Periodical cicadas, Magicicada spp., have the longest life cycles known for insects. In any one population, all but a tiny fraction are the same age. The nymphs suck juices from the roots of deciduous forest trees in eastern United States. Mature nymphs finally emerge from the ground, become adults, mate, lay their eggs, and die within the same few weeks of every seventeenth (or, in the South, every thirteenth) year. Not one species does this, but three. There are three separate and distinct species that occur together over most of the range of periodical cicadas and, wherever the species coexist, they are invariably synchronized. In different regions, different “broods” of periodical cicadas may be out of synchrony by several years, but the species (in a given region) never are. Finally, the same three species—the same as nearly as anyone can tell by looking at them or listening to the songs of their males—exist both as 17 and as 13-year periodical cicadas! [Pp. 133–134; Note that the three species are now considered to be seven species, each with their own period of either 13 or 17 years (Marshall 2008)]

In the wake of Bulmer’s pioneering paper a rich literature on discrete time models for semelparous organisms developed, see (Behncke 2000; Webb 2001; Diekmann et al. 2005; Cushing 2009; Cushing and Henson 2012; Kon 2012, 2017; Cushing 2015; Wikan 2017) and the references given there. The population splits into year classes according to the year of birth (equivalently: the year of reproduction) counted modulo k. As a year class is reproductively isolated from the other year classes, it forms a population by itself. Accordingly, competition may lead to exclusion.

Despite this rich literature, the spatio-temporal pattern displayed by periodical cicada population dynamics is, we think, still an enigma. The interest of one of the authors in the subject was rekindled while refereeing an early version of (Machta et al. 2019). The model introduced and studied in that paper is characterized by

  • uniform (i.e., age-class unspecific) negative density dependence during development;

  • positive density dependence for reproduction.
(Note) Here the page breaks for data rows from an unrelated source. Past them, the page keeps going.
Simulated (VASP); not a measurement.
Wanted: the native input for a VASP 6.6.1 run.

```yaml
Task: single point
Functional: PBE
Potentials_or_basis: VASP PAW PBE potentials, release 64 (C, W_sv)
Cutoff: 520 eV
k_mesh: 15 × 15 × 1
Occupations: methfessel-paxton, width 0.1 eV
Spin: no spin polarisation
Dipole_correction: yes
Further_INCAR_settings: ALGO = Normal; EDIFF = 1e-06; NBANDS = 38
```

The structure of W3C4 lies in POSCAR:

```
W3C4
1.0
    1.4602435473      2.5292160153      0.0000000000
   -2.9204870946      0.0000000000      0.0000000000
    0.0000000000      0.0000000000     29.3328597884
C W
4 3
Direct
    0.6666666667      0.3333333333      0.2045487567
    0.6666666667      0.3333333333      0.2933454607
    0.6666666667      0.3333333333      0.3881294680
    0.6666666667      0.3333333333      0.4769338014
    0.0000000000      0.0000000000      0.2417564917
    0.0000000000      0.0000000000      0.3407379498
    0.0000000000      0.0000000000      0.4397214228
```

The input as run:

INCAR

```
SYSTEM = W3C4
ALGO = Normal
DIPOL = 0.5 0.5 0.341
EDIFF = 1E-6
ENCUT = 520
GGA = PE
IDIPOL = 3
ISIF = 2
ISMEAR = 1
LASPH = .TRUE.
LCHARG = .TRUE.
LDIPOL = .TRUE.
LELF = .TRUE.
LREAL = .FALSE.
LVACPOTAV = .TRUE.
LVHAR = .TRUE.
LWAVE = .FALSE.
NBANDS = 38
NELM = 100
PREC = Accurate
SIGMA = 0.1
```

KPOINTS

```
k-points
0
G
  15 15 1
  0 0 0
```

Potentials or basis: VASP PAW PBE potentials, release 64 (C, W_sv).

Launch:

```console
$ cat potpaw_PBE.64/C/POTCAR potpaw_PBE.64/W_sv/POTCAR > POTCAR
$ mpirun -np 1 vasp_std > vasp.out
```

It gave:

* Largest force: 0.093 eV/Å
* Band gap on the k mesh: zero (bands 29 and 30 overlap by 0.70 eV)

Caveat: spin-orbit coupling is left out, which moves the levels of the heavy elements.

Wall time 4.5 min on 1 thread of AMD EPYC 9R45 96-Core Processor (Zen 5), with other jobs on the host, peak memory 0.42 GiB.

The first of these captures competition for food, the second satiation of predators to eat adults in a given year (Williams et al. 1993).

The paper (Machta et al. 2019) considers the limit \(k\rightarrow \infty \) and employs a continuous time description of the competition for resources (whence the word “hybrid” in the title). The main result establishes the instability of any steady state with more than 1 year class present.

Here we focus on the “full life cycle” map, i.e., the k-times iterated Leslie matrix, cf. (Davydova et al. 2003, 2005). The full life cycle map is represented by a diagonal matrix. If competition is uniform, in the sense that in any year any of the survival probabilities is the product of a fixed age-class specific factor and a year-specific factor that is the same for all age-classes, the diagonal elements all have the same overall survival factor. In other words, negative density dependence results over a full life cycle for all year classes in exactly the same multiplication factor. Each diagonal element has an additional reproduction factor. Positive density dependence causes this factor to be highest for the year class that had, in the year that it reproduced, the highest density. In this way, a numerical advantage is reinforced and asymptotically there remains, “generically”, only 1 year class: all the others go extinct. See Fig. 1 for an example.

Note that this holds independently of the resulting single year class (SYC) dynamics in the sense that the winners may exhibit ultimately steady state, periodic or even chaotic dynamics. Also note that it depends on the initial condition which one of the k year classes will win the competition. Domains of attraction (or, dominance) are separated by sets of special initial conditions for which several year classes coexist forever (e.g., steady coexistence states and their stable manifolds). In principle these separatrices may have an intricate structure [e.g., see (Hofbauer et al. 2004)].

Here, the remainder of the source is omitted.